Despite the Gaza ceasefire, Israel’s ethnic cleansing has not let up in Jerusalem, while the US and EU-backed Palestinian Authority acts as Israel’s puppet.

Yet Western liberals and “progressive” US politicians – among them many who rhetorically support Palestinian rights – are often uncomfortable with or outright opposed to Palestinian armed resistance, or even nonviolent boycotts.

Others say they support Palestinian rights, yet still also support US imperialism, regime-change efforts and sanctions against peoples and countries in the region.

Those in US crosshairs are typically the only countries or organizations that actually provide support for the Palestinian resistance.

So can Palestine be liberated while the US remains the imperial hegemon, backing despotic client regimes and waging invasions, bombings and proxy wars against any state that resists its domination?

Did May’s Israeli attack on Gaza mark a turning point in how the world sees Israel and the Palestinian struggle?

And do people in the region support resistance – despite US efforts to sow sectarianism as a tactic to divide its opponents and turn people in the region against each other?

These were some of the topics journalist Rania Khalek and I covered Wednesday in a wide-ranging discussion on her show Dispatches on BreakThrough News.

We also talked about Israel’s “new” government and whether it makes any difference for Palestinians.

Watch the video above!




I am continually grateful for Ali's speaking about imperialism (this must include capitalism, the source of imperialism though he doesn't often mention it). I love this quote from the interview - "You can't have liberation in one country." It echoes for me Trotsky's "You can't have socialism in one country" in his call for international revolution to counter Stalin's policy of "socialism in one country." Ali is great when he says "I refuse to be grateful for crumbs."

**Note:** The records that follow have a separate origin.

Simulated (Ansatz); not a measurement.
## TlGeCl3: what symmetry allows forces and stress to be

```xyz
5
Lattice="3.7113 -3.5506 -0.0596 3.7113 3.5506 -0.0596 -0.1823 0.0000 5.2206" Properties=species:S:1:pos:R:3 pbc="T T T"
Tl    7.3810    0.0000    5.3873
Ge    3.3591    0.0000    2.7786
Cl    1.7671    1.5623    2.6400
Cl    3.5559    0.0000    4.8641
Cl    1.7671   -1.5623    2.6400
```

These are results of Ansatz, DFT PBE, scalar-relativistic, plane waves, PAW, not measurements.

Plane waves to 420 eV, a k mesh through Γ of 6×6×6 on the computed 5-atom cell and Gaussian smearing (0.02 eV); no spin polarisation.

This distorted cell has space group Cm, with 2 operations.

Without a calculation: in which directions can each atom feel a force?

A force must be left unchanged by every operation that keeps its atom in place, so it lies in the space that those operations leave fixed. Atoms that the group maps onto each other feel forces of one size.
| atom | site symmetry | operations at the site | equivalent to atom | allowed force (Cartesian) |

My day starts with Salat and I pray for Palestine as I have prayed for Palestine these past nine years. Nothing seems to have changed for the better in this time. However, I will not stop praying simply because Israel continues to be evil. Allah knows.


As progressives rebelled against Democratic party orthodoxy in 2000 and worked hard to undermine Al Gore in an effort to elect Nader, against all odds, I made it my business to confront every one of them I could find with the probability and as it turned out, the FACT that they made the difference in 4 states, any one of which could have saved us from GWB and co and a million+ Iraqis from US. Eventually most progressives saw the light and the electoral war is where it is and should be; a life and death struggle for just a shot at a future for the human race.
I see the role many progressives are playing now, with tacit support of Hamas and explicit condemnation of the PA, as having similar rationale and possibly a similar affect on the struggle for a Palestinian state, leaving aside the One State – Two State debate.
Nader was right on the issues (largely). He not only had a right to criticize the Dem Party, he had an obligation to his supporters and by extension, humanity itself to do so. If he didn’t, who would and when if ever? His campaign was destined to go down in flames but it was vitally important that it get the attention of the broader public, at all costs.
Mercifully I won’t go on (you’re welcome) with parallels between that and Ali’s positions on the squad and Hamas and the holy rockets, it’s enough.
Ali must continue to point out hypocrisies and double standards, whenever and wherever but there are alliances and principles more fundamental than the fun and games of pointing out hanging snots, which must be seen to for their immediate critical importance in the non-academic struggle for real progress.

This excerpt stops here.